Comic Review: Doomsday Clock #1 (DC Comics)

Since the beginning of DC Rebirth, it was revealed that the cause for the tampering of events within the DC Universe timeline all pointed back to Alan Moore and Dave […]

Since the beginning of DC Rebirth, it was revealed that the cause for the tampering of events within the DC Universe timeline all pointed back to Alan Moore and Dave Gibbons groundbreaking classic, Watchmen.

Geoff John’s has been foreshadowing this connection ever since his New 52 run on Superman, and now it’s finally time for Geoff John’s with the assistance of Gary Frank to finally deliver the answers to the mysteries that have developed since DC Rebirth and every DC title since Rebirth.

It’s the Year 1992, years after the events of Watchmen, a lot of things have occurred across the globe but the biggest story that is plaguing the world is the global manhunt for Ozymandias. Since the events of Watchmen, Ozymandias has gone into hiding, Nite Owl and Silk Spectre have long vanished, and somewhere out there, Rorschach is investigating all of it by breaking The Mime and The Marionette out of prison as the supposed end of the world counts down. But is this the Rorschach that everyone knows? Or is this someone else? Who is behind the turmoil that is plaguing the world? And what does this have to do with Superman and the rest of the DC Universe?

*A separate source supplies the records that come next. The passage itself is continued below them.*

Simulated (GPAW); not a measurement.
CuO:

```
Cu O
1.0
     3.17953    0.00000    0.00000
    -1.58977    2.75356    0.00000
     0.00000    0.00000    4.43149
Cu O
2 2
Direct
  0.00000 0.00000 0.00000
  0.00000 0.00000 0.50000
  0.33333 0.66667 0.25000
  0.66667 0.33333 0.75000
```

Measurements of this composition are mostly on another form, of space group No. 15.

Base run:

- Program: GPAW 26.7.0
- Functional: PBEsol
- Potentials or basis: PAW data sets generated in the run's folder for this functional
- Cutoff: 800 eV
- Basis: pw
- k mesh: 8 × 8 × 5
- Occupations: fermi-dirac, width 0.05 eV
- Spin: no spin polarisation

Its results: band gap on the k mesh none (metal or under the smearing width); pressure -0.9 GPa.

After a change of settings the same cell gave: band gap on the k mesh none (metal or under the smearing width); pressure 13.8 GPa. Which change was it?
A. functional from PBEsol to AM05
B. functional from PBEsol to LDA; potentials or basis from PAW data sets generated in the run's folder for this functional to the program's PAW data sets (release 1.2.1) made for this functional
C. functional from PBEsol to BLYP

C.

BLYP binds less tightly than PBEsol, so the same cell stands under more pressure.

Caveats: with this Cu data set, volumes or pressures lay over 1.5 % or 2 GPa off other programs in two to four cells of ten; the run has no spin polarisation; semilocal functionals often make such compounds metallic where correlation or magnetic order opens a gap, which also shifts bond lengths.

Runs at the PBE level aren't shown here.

Geoff John’s couldn’t be more perfect than he already is to be the sole writer to tell a tale of epic proportions such as this. John’s has written legendary stories such as Green Lantern, Infinite Crisis, Blackest Night, Flashpoint, Forever Evil, Darkside War etc and he’s always one to make sure to weave great stories out of continuity. In regards to this story, John’s makes great effort to channel the kind of tone that Alan Moore delivered within Watchmen. The world has gotten darker, rotten and colder since Watchmen, and it feels like a natural, organic progression from the original take.

Johns seems to nail all the grim and grit and introduces two characters, The Mime (dude) and the Marionette. Part of me feels as though they may possibly be a parallel or an analog of two Rogues that are well known within Batman’s wheelhouse if you catch my drift, but that remains to be seen. The writing is great, luring the reader in, and casting readers in a shroud of mystery that only then starts swinging with intrigue and surprises as the story unfolds within this issue. At times I was concerned with how this book would read, but it seems that Geoff John’s seems to know what he’s doing. Which is great and I only hope within the span of 12 issues, John’s can stick the landing in telling a tale that will be cohesive, make sense, and be a great story that will hopefully be remembered in all of comicdom.

Gary Frank’s artwork is glorious and gorgeous in every way possible. His artwork in regards to the overall theme, narrative, and tone is spot on with Geoff John’s writing that it perfectly sets up the visual aesthetic that’s required for the execution of this tale. His artwork manages to capture the spirit of Dave Gibbons Watchmen era style, and with the help of Brad Anderson’s wonderful hand at coloring, it makes the book all the more immersive and beautiful as a potential successor to Watchmen.

If you’ve been reading DC Rebirth and any of the titles that carry the plot threads that’s from it (whether it’s Titan’s, Detective Comics, Superman, Action Comics, The Flash etc), or if you’ve read Watchmen and are curious to see how this will potentially connect the DCU to Watchmen, then I think the comic is worth the read and investment. This seems like it could easily be a gimmick, and it most definitely could be perceived that way if it had been written by any other writer, but thankfully it’s in the good hands of Geoff John’s. I feel that John’s has a general idea and direction for this story, and I feel that John’s, Frank and Anderson are promising a story worth reading that may or may not stand the test of the time. As for now, no one knows other than that this is a solid preliminary issue that holds a lot of promise, raises a lot of questions, and provides some answers that will be worth the time investment to see where John’s, and Co go next for the DC Universe.